EYE OF THE NEEDLE -- At the AMC Academy, K-B Crystal, K-B MacArthur, NTI Landover, NTI Tysons Center, Outer Circle, Roth's Manor, Roth's Randolph, Showcase Beacon Mall and Towncenter 3.

They meet in misty Scottish scenery, during World War II. He is a Nazi and she is a patriotic Englishwoman. He is a spy, and she is the slavish wife of an embittered pilot who lost both legs in a civilian car accident. He cares for no one, and she is anxious to please everyone. He has nerves of steel and she is a nervous wreck.

These are the leads of "Eye of the Needle" played by Donald Sutherland and Kate Nelligan in the film version of Ken Follett's spy novel, directed by Richard Marquand. ("Needle" is is his nom de guerre; the title has nothing to do with rich men or Biblical camels trying to go through the eyes of needles.) The oddity of this romance and its picturesque setting do a great deal to lend interest to an otherwise minimal (for a spy picture) story.

Possible mysteries and suspense are thrown away in the first part of the film, when an affable Englishman in a key job at a London railway is discovered by his cherry landlady to be sending messages to Germany, and he quickly knifes her and returns to his task. We immediately know not only who he is -- a German aristocrat personally placed there by Hitler -- but that his character contains no conflicts in pursuance of his duty. So the only question remaining in the film is whether he will be able to keep a rendez-vous with a German submarine off the Isle of Mull, inhabited only by the heroine and her family and one drunken light house keeper. Sutherland does such an efficient job of presenting the spy's cold dedication that there is no shred of a thought that romance or pity will ever distract him.

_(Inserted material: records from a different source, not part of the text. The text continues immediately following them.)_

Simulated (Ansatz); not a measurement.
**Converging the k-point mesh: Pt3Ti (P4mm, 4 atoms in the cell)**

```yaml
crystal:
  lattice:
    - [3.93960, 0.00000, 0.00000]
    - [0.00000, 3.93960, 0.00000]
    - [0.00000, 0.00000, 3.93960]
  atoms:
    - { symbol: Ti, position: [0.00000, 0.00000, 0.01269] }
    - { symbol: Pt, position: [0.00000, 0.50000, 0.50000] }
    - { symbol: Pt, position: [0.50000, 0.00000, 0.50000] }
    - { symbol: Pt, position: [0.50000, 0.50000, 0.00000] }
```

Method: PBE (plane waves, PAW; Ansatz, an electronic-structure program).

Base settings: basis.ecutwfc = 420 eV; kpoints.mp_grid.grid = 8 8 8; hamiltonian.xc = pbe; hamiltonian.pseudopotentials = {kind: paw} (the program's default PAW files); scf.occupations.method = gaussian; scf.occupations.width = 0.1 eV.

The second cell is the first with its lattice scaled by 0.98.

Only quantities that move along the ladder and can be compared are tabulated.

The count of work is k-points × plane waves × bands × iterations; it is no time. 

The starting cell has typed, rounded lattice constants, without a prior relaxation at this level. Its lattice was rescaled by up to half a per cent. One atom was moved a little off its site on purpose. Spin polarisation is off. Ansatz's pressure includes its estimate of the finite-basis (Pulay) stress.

But strange as these wartime bedfellows are, one could accept, perhaps, their finding some momentary bond if it were not that he is such an exaggeratedly efficient war machine, even to the point of being generally bullet-proof and she is such a stumbling bundle of fallibility that she is incapable of putting a box against a wall without its falling back onher foot.

It has the unfortunate effect of tugging the audience to the bad guy's side. He may be a Nazi who would just as soon stab you as look at you, but, to an audience more used to the frustrations of peacetime than the terrors of war, there is that feeling that he would at least make the Metro run on time.